Jenn M. Jackson is a doctoral candidate in American Politics who entered the program in 2014. Her primary research topics include Black Politics, news media, social movements, and gender & sexuality. 

In her dissertation, Jackson investigates the ideas and actions of young political actors to answer the question, "What has changed about Black Politics?". Methodologically, she utilizes quantitive analysis of survey data, computationally-coded news content, and qualitative analysis in the form of interviews and case study method to answer critical questions concerning the emergence of social movement organizations and their impacts on the mainstream public sphere.
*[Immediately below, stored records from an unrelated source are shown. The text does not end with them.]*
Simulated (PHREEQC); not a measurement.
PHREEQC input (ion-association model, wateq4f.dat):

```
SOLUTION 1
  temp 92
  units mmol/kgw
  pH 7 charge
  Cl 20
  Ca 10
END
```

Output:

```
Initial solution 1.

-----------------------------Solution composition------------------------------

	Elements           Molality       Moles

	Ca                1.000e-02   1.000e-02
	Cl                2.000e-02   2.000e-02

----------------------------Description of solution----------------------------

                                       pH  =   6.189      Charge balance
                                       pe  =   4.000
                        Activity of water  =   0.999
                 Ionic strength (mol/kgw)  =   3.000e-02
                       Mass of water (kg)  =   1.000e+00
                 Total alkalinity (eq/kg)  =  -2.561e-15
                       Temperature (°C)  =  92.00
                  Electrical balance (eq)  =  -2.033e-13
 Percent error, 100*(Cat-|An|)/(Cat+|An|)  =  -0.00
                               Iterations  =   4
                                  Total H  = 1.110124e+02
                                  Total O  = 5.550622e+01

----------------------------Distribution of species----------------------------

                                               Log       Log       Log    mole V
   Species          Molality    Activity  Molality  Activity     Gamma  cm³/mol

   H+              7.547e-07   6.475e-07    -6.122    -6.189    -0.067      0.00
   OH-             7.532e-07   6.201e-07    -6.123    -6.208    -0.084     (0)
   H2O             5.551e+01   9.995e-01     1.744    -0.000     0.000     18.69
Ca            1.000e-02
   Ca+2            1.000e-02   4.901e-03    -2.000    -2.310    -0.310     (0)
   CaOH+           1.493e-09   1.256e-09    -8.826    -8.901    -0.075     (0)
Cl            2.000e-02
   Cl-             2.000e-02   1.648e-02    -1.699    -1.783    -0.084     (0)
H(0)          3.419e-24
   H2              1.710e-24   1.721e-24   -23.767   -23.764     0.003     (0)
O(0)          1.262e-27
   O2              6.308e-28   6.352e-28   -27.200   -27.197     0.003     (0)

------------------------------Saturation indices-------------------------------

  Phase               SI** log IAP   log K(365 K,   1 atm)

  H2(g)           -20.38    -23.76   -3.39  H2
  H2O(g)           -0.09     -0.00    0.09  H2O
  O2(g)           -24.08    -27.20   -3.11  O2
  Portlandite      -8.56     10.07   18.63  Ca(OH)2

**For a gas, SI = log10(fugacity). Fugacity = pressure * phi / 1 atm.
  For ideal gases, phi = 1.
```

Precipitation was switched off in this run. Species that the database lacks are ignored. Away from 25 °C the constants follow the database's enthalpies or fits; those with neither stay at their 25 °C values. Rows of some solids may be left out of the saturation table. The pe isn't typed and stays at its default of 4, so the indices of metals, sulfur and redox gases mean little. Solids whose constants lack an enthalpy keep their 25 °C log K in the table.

Jackson is a 2017-2018 Urban Doctoral Fellow, a 2016-2017 APSA Minority Fellow and a 2014 Graduate Parent Fellow. She has received the Edith Heller Juda Scholarship, an award given to highly motivated students at the University of Chicago who have demonstrated a personal commitment to social and economic justice for all people and who have indicated their intention to dedicate themselves and their professional careers to the pursuit of these fundamental objectives, during each year of her graduate career at the University.

For the 2016-2017 and 2017-2018 academic years, Jackson serves as a co-facilitator for the American Politics Workshop in the Department of Political Science at the University of Chicago. She works as a Researcher at the GenForward Survey Project where she conducts research on social issues facing millennials. Jackson also served as the Managing Editor for the Black Youth Project at the University of Chicago from 2015 to 2017 where she empowered voices of Black millennials in the digital space and educated Black and Latino/a Chicago-area students on research methods and student activism. 

Born in Oakland, CA, she earned a BS in Industrial Engineering from the University of Southern California with a minor in Sociology. She went on to earn an MA with honors in Political Science from California State University, Fullerton where she later taught Political Science Research Methods and Black Politics.